Route search request by using the date in index name

Hi,

I am testing ILM, this is my configuration:

ILM Policy:

PUT _ilm/policy/test_policy
    {
      "policy": {
        "phases": {
        "hot": {
          "actions": {
            "rollover": {
              "max_docs": 1000
            }
          }
        }
      }}
    }

Index template:

PUT _index_template/test_template
{
  "index_patterns": [
    "test-*"
  ],
  "template": {
    "settings": {
      "index.lifecycle.name": "test_policy",
      "index.lifecycle.rollover_alias": "test_alias"
    },
    "mappings": {
      "properties": {
        "testfield": {
          "type": "keyword"
        }
      }
    }
  }
}

Bootstrap index:

    PUT /<test-{now{YYYY-MM-dd.HH.mm.SS}}-000001>
{
  "aliases": {
    "test_alias": {
      "is_write_index": true
    }
  }
}

With this configuration, on every rollover new index is created, and since I am using date math in index name, every index contains rollover time in its name.

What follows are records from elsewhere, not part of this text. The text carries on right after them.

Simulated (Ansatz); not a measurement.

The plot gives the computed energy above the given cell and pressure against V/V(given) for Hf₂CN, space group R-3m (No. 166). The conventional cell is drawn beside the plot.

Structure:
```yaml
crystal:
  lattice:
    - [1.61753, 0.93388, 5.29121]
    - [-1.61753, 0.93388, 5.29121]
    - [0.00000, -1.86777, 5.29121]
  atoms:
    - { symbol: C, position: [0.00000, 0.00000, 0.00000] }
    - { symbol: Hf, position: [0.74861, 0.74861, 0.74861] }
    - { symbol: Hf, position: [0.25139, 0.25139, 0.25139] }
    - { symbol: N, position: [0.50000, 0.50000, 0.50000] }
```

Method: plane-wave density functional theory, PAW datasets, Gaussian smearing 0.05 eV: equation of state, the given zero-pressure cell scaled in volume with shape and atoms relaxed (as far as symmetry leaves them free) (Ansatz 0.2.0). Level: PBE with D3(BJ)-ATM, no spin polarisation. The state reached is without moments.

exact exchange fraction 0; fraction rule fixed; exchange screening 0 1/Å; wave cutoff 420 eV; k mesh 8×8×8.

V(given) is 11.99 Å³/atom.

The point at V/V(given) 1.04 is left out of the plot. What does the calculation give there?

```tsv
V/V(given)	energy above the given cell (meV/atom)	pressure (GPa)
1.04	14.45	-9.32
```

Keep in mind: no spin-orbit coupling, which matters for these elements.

I would like to pass date or date range along with my search request, so that search request would hit only index or indices that contain data matching the date or date range I have provided. That would be done by doing the math based on rollover time in index name and date I have provided with my search request. Is there such option in Elasticsearch?

Thanks.

That won't work with ILM, because every time that a policy rolls over it increments the counter on the end of the index name, it doesn't change the timestamp.

1 Like

It seems like it increments the counter, but also sets the rollover time in index name since I have used date math in bootstrap index. Here is a list of indices after few rollovers:

GET /*/_alias/test_alias
{
  "test-2021-04-08.09.27.23-000002" : {
    "aliases" : {
      "test_alias" : {
        "is_write_index" : false
      }
    }
  },
  "test-2021-04-08.09.47.22-000003" : {
    "aliases" : {
      "test_alias" : {
        "is_write_index" : false
      }
    }
  },
  "test-2021-04-08.10.07.22-000004" : {
    "aliases" : {
      "test_alias" : {
        "is_write_index" : true
      }
    }
  },
  "test-2021-04-08.09.15.34-000001" : {
    "aliases" : {
      "test_alias" : {
        "is_write_index" : false
      }
    }
  }
}

So, test-2021-04-08.09.47.22-000003 index contains data (logs in my case) with @timestamp in time range 09h 47m - 10h 07m. I am wondering if there is some kind of query where I could say 'I need logs with timestamp between 09h 50min and 10h 00m', and Elasticsearch would use rollover time in indices names to route that request to test-2021-04-08.09.47.22-000003 index and run search request only against that index.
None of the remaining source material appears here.